An integral concrete body for erosion control includes three separate sections of differing configuration. The sections include a lower tapered section that is in the form of an elongated tapered pile-like member. The upper section of the concrete body is generally rectangular. A transitional section that is also tapered forms a connection between the upper and lower portions of the concrete body. The plurality of the concrete bodies can be installed side by side with tongue and groove connections interlocking the bodies upon assembly. A plurality of the concrete bodies can be placed side by side to form a bulkhead or breakwater. In one embodiment, each concrete body can be comprised of separate connectable members. Anchors can be used to support the concrete bodies laterally, to prevent tilting or tipping when exposed to erosion, wind, or wave action.
|
15. A method of erosion control for controlling erosion at a shoreline next to a seabed, comprising the steps of:
a) placing a network of concrete bodies along a shoreline to be protected from erosion, each of the concrete bodies having a lower end portion with a smaller cross section, a middle tapered section, and an upper end portion with a larger cross section; b) partially embedding each concrete body into the seabed in a position that places the lower end portion of each concrete body in the seabed and the middle tapered section next to the seabed, the upper end portion being an exposed portion of the concrete body that extends above the seabed and next to the waterline; c) wherein each concrete body is closely positioned to an adjacent concrete body; d) using a flow channel in each concrete body to pump fluid under pressure through the concrete body and externally thereof to aid in the embedding of step "b", the flow channel extending uninterrupted between the upper and lower end portions of the body and to the laterally extending surfaces of the middle section, the flow channel system having inlet and multiple outlet water jetting openings and being uninterrupted between the inlet and outlet openings; and e) laterally restraining the concrete body.

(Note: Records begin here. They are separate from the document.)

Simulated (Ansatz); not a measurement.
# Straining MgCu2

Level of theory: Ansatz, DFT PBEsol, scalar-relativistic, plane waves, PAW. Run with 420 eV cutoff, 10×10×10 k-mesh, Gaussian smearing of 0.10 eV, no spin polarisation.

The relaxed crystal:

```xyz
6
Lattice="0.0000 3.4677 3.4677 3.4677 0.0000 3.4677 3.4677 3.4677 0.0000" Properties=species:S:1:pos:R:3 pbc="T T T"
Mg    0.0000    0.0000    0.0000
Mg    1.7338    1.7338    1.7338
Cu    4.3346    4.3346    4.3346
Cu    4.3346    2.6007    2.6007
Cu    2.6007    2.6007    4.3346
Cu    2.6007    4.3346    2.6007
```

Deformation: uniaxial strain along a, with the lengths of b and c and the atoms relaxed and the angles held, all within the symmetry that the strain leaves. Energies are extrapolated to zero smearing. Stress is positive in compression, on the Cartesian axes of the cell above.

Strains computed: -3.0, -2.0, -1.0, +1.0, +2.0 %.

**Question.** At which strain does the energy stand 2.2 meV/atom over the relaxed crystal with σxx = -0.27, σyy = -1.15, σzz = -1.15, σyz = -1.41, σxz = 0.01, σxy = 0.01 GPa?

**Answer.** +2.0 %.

1. A breakwater apparatus for protecting a shoreline next to a marine environment that has a seabed and sea water above the seabed, comprising:
a) a plurality of concrete bodies, each having upper and lower sections, front and rear surfaces and side surfaces, the upper section being much wider between the side surfaces than the lower section, a middle transition section that is in between the upper section and the lower section, the middle section having laterally extending surfaces that extend between the top of the lower section and the bottom of the upper section, the bodies being positioned side to side with their respective side surfaces abutting and extending in a line along the shoreline to be protected; b) an uninterrupted flow channel water jetting system that extends uninterrupted between the upper and lower end portions of the body and to the laterally extending surfaces of the middle section, the flow channel system having inlet and multiple outlet water jetting openings and being uninterrupted between the inlet and outlet openings; c) the outlet openings communicating with the lower end portion of the concrete body and the laterally extending surfaces of the middle section to define a jetting means for transmitting fluid under pressure to the lower end portion of the concrete body and to the middle section of the concrete body during installation of the concrete body into the seabed.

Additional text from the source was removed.